22 October 2014 | The record billions of dollars paid out by British Petroleum to U.S. Gulf Coast States in the wake of the Deep-water Horizon blowout is big news again, after the details of the settlement were released on October 5th. The compensation equates to the disaster– a total of over $20 billion, including some $ 5.5 billion in federal pollution fines and $7.1 billion to cover damages to natural resources and fisheries. However, there’s one place the obvious costs of devastation won’t show up, and that’s in the calculation of gross domestic product. The year of the spill, United States’ GDP gained from the subsequent spending, as well as temporarily employing thousands of cleanup workers, scientists, and lawyers, in a perverse employment blip. What is wrong with this picture?

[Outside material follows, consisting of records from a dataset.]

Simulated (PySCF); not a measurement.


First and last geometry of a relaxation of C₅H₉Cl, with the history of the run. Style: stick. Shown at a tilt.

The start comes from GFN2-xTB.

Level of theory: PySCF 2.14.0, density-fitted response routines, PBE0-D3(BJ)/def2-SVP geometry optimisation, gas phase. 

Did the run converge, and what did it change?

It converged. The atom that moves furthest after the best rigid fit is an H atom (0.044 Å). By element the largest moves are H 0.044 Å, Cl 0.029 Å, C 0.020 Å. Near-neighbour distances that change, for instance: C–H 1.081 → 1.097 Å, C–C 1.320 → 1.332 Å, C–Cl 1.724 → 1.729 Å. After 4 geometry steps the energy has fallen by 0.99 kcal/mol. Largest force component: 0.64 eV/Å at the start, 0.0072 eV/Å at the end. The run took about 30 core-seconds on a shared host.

For decades economists and policy-makers have struggled with how to track productivity and wealth. GDP remains the favored metric, despites its obvious shortcomings, particularly when it comes to measuring current and anticipated human well-being. Alternative indices have been tried, but they don’t garner the respect of conventional economists, and are abandoned at the side of the economic growth- obsessed world.
And why does it matter? When huge environmental disasters are seen to have ‘positive’ economic consequences by traditional measures of prosperity, they are masking lasting damage to human well-being, much of which is tied to intact ecosystems and ecosystem services. Worse still, the incentives to create policies that minimize the risk of future disasters are just not apparent. And it’s not just misevaluations of disasters – it’s the gradual eroding of our natural world, with economic models to support that behavior. If ecological consequences don’t find their way into economic measures of prosperity, irreversible degradation of natural systems will be difficult to avoid.
Natural capital accounting can help to create a more reasonable picture of the true wealth of communities and countries, as it takes into account not only productivity (revenues and jobs) but also the wealth contained in natural resources and ecosystems. This includes hidden services: providing air to breath, food to eat, protection from storms, places for recreation and long-lasting tradition. But even here conventional economics fails us: economic theory assumes that resources have no economic return until extraction, which leads to the perverse conclusion that it is advantageous to take everything to the last drop, rather than to utilize resources sustainably and allow nature to replenish itself. Social scientist Colin Clark famously called this ‘the clear-cut economy’ – a dead end in terms of sustainability and future human well-being.
Getting a grip on real measures of prosperity is urgently needed. A collaboration of the ecological and economic sciences is needed to assess the true value of ecosystems and their services. Those values could then be represented in cost-benefit analyses and objective assessments of the trade-offs inherent in development decisions. Such information might tip the balance against permitting risky operations, like Deep-water oil extraction, in sensitive areas. More importantly, this sort of information could support a new paradigm of growth with equity, as is repeatedly called for: even in the Pope’s encyclical and his recent message to the UN General Assembly. While efforts like the U.N.’s recently adopted Sustainable Development Goals point us in the right direction, we are in desperate need of adequate measurements to record and promote progress, to complement or even replace outdated and misguided measures like GDP.
If we don’t start to focus on what’s really important to human prosperity, the environmental degradation supported by our current principles of economic progress will inevitably result in the loss of our global ecosystems’ ability to support human communities. When we reach this point of ecological dysfunction, we will be left with no second chances to get it right.